“Who am I?”, is a question that has guided my very existence. Vichar or direct self-inquiry as it is known in Sanskrit was the primary practice recommended by Sri Ramana Maharshi and my own Guru Sri Harilal Poonjaji or “Papaji. It is also one of the main foundational practices in Buddhism.
As a child, I grew up outside of my own culture and felt the differences in the way people interpret their experience. In my youth I continued to seek an answer to what really makes people tick, by continuing to explore different cultures and all of the different mindsets in adventure travel. It helped me loosen the mental grip my own culture may have still held over me. Many years later I realized, that all of the adventure travel in my youth was actually lead by left over desires from previous lives to revisit places I was still attached to, thus fulfilling my unfinished desire karma.

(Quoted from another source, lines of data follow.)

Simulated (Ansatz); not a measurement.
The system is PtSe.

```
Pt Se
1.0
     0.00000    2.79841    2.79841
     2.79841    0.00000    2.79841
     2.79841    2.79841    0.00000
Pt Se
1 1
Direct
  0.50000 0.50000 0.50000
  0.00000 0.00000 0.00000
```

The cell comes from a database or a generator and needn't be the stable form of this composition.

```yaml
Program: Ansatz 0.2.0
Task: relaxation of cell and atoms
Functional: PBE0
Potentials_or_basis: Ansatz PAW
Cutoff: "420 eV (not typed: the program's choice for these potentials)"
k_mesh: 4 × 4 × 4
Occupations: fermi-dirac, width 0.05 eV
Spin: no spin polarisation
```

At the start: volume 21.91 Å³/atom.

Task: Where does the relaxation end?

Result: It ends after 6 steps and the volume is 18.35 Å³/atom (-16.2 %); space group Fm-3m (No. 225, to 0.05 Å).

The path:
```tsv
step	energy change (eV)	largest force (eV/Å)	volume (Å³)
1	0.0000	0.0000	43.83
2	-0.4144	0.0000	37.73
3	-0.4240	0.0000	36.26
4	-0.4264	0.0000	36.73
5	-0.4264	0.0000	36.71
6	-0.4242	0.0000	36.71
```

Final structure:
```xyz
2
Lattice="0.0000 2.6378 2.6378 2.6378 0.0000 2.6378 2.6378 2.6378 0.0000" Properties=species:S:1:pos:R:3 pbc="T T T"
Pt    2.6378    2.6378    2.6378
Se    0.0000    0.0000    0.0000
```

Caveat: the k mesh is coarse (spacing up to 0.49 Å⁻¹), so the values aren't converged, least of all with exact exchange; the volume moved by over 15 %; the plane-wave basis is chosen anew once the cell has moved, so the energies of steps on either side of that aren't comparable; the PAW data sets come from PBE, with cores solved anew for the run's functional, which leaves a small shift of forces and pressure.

Along the way, I learned the practice of Reiki which helped me quiet the mind and raise my life force energy. I am certain that the growing silence within me, due to my Reiki practice, helped me later to see through outer appearance and to recognize a true saint when I met him. It is through grace, that my travels eventually led me to India and to the feet of the sublime Sat Guru Sri H.W.L Poonjaji in 1992. “Papaji” was one of the three main disciples of Sri Ramana Maharshi who fully woke up in his presence. Under his loving care, I learned a different way to approach my query.
By questioning Papaji with all of my doubts, they were mirrored back with the still movement of emptiness, similar to an Aikido Master who present and centered, can never be touched when parried by his students, but effortlessly deflects all the energies which try to attack with present still mind. Papaji modeled a fullness, with the presence of here and now, a presence of heartfelt devotion and love. Through this pure spaciousness, unadulterated by ego identification, I learned to listen to the song of silence.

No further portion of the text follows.